Our love for God must be a love that grows. Because without true love, there is no true knowledge of God. As J.I. Packer wrote, there is all the difference in the world between knowing about God and knowing God. The presence or absence of love makes the difference. An atheist professor of theology might know far more about God than many Christians do, but because he doesn’t love God, he doesn’t know God at all.
When the Apostle Paul wrote 1 Corinthians 13, he wasn’t composing a sonnet or a ballad on the theme of “love” for the Corinthians to admire. He was doing quite the opposite: reproaching the Corinthians severely for the evident lack of love that they were displaying. Yet the result is one of the most beautiful passages in the entire Bible, one that is frequently read at weddings and funerals and on other occasions. It is no wonder that Jonathan Edwards (1703–58), in his sublime treatment of this chapter in sixteen sermons, Charity and Its Fruits, expounded on love in his final sermon, “Heaven, a World of Love.”

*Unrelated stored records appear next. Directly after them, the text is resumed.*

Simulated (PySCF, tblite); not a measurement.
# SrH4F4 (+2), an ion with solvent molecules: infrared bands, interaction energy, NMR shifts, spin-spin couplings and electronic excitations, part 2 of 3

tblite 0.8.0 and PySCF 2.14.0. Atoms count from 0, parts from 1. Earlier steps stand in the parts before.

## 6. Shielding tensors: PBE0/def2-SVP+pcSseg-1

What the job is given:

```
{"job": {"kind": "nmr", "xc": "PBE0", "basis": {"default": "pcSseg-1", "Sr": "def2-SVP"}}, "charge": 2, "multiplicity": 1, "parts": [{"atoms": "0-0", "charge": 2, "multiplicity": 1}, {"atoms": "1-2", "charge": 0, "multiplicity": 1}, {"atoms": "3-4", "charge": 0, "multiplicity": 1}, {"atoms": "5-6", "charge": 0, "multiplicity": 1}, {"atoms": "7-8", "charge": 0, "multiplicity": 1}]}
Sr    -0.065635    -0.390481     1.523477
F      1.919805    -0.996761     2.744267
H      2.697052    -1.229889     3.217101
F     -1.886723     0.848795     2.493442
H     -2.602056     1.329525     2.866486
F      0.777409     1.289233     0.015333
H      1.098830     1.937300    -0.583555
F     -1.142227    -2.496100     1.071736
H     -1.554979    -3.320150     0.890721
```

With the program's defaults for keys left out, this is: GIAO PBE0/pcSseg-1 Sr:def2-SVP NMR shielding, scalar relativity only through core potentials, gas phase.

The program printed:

What is love? The clear answer from the Bible is that “God is love” (1 John 4:8, 16). There is no true love in the universe except the love that has its source in God. Our love for God, our love for other people, whether in family, church, among friends or elsewhere, has its origin in the God who is love.
If God had never created anything, He alone would exist. But in fact, God does create, and into this vast space God creates or enables the creation of all kinds of objects—jewels, crystals, kaleidoscopes, lenses, prisms, mirrors, stained glass windows—that reflect and spread and scatter the light that comes from Him who is light with all the colors of the rainbow. Now we have a universe that is ablaze with light, but the source of that light is God alone.
Now substitute “love” for “light.” God is love, God is the only source of true love, but that love is emitted and radiated to all His creatures, who should reflect that love back to Him and to one another. This true love has certain hallmarks and characteristics that mark it out as genuine. We’ll look at three of them.
“Love never ends” (1 Cor. 13:8). Love must be eternal because God Himself is eternal. God cannot fade, wither, perish, or die; therefore, neither can true love.
Here is a reality that we must all recognize: the need and longing for eternal love is found in every human heart. We all long to love and to be loved, with a love that will never end. Not only has God put eternity into every human heart, as it says in Ecclesiastes 3:11; more poignantly, He has put the yearning for eternal love into every human heart.
What would eternity be without love? It would be eternal misery. And is love truly love if it is anything less than eternal? Try this: make a list of books, films, poems—but perhaps especially songs, of all genres—that have the word “love” combined with words such as “eternal,” “everlasting,” and “undying.” I can guarantee you that it won’t be a short list.
This points to the certain reality that we have all been created for relationship, created to love and to be loved. The God who is Himself an eternal loving Trinitarian fellowship of persons—Father, Son, and Holy Spirit—created a man and immediately said about him, “It is not good that the man should be alone” (Gen. 2:18). So God created a companion for the man, a fellow being, so that each could love and be loved. This need finds expression in marriage, but community is not restricted to marriage. We are all created to relate to others, and to relate to God, in love.